UK: (Re)insurance Weekly Update 01- 2017

Last Updated: 19 January 2017
Article by Nigel Brook
Most Read Contributor in UK, October 2017

A summary of recent developments in insurance, reinsurance and litigation law.

This Week's Caselaw

Harlequin Property v Wilkins Kennedy: Whether judgment should be ordered in dollars or sterling/appropriate rate of interest

http://www.bailii.org/ew/cases/EWHC/TCC/2016/3233.html

Given the current rates of exchange for sterling, it is increasingly important for defendants to know in which currency the judgment sum will be expressed and which exchange rates should be used. The White Book notes that a judgment can be given in a foreign currency or its sterling equivalent at the time of payment. Prior caselaw has established that damages should be calculated "in the currency in which the loss was felt" by the claimant (see The Canadian Transport [1979]).

Here, the judge had identified the recoverable sum in the main judgment as USD 11 million approximately, and the defendant sought an order that the judgment be expressed in sterling and should be calculated in accordance with the exchange rates set out in the claimant's own evidence at trial. Coulson J agreed, on the basis that all the relevant sums paid in the case, and all the figures mentioned in contemporaneous documents, had been in sterling.

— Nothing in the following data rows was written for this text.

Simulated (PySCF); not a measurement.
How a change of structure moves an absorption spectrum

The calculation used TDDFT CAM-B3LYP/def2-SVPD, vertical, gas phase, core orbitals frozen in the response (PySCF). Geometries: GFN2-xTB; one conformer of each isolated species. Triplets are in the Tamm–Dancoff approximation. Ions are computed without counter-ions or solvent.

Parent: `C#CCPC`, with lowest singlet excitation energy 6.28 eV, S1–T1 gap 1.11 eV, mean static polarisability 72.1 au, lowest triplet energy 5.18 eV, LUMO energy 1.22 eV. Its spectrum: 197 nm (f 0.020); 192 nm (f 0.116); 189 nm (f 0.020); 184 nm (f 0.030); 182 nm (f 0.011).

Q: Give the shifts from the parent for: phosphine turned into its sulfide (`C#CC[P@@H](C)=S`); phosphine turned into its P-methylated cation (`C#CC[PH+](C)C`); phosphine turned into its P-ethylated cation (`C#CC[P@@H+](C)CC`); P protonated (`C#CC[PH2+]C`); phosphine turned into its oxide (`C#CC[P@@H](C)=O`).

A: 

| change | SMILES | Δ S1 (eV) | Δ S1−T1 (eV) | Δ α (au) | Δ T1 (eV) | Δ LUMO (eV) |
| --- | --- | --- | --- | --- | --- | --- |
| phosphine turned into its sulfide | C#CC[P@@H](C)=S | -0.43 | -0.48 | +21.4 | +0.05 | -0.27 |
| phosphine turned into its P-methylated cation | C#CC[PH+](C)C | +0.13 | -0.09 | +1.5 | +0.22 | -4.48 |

A further issue was the applicable rate of interest. The court will ask what rate of interest the claimant would have had to pay in order to borrow money to replace the money which he has been kept out of. In this case, the claimant sought to recover sub-prime borrowing rates ie the rate applicable to a small hypothetical company "whose only business was a development of a new resort in the Caribbean, seeking to raise funds in sterling and in the UK and which could not offer security" (namely, around 12-15%). The judge held that such a comparison was "artificial and unhelpful" because "The claimant did not borrow money and, on the balance of probabilities, I find that it would never have been lent any money because of its complete lack of financial security and credit-worthiness... It would be wholly wrong in principle for the claimant now to take advantage of their own sub-sub-prime status to increase the recoverable interest rate".

The defendant was ordered to pay 1.5% above base for the relevant period.

Elkamet v Saint-Gobain: Whether party benefiting from a costs order should be compensated for exchange rate movements

https://www.lawtel.com/MyLawtel/FullText/AC0153131ChD(PatentsCt).pdf

Recent movements in the sterling exchange rate were also the subject of this case. A novel point was raised by the party which was entitled to its costs in this action. It argued that, since it had had to exchange euros into pounds in order to pay its solicitors' bills, it should be compensated for losses resulting from the decline in the exchange rate between the pound and the euro since 23rd June 2016.

Arnold J agreed with this argument in principle: "If one accepts, as I do, that in principle the court has power to make an order for damages or costs in a foreign currency, then it seems to me to follow as a matter of logic that the court ought to have power, if it decides to make an order in sterling, to compensate for any exchange rate loss."

However, the judge also recognised the practical difficulties that this principle might raise. For example, no court will be able to predict what the exchange rate will be at the date of payment (which is the relevant date).

Here, the judge calculated the exchange rate loss as at the day before's exchange rate, and then rounded this figure down (from £23,555 to £20,000) to recognise the possibility that by the date of payment, the exchange rate might have appreciated again.

Agents Mutual v James: Whether an application to court can be amended

http://www.bailii.org/ew/cases/EWHC/Ch/2016/3384.html

The claimant applied, by notice, for summary judgment on the defendant's counterclaim. After judgment on the scope of the application, the claimant sought to amend his application, to add in further grounds. The issue to be decided was therefore whether a party can simply amend its application to the court or whether this instead amounts to a further, free-standing, application. Ordinarily, this would not matter, but in this case, a deadline had been set to bring the application for summary judgment, and that deadline had since passed (so that, if this is a new application, it would be subject to a stay).

There is no prior caselaw on whether an application notice under the CPR may be amended once issued.

Master Matthews held that the court's general case management power under CPR r3.1(2)(m) allows the court to permit an amendment: "In my judgment it will often further the overriding objective if the court allows all issues between the parties about summary judgment to be decided at the same time, rather than require the applicant to issue a fresh application". However, on the facts of the case, Master Matthews did not think it would be right to give permission to amend.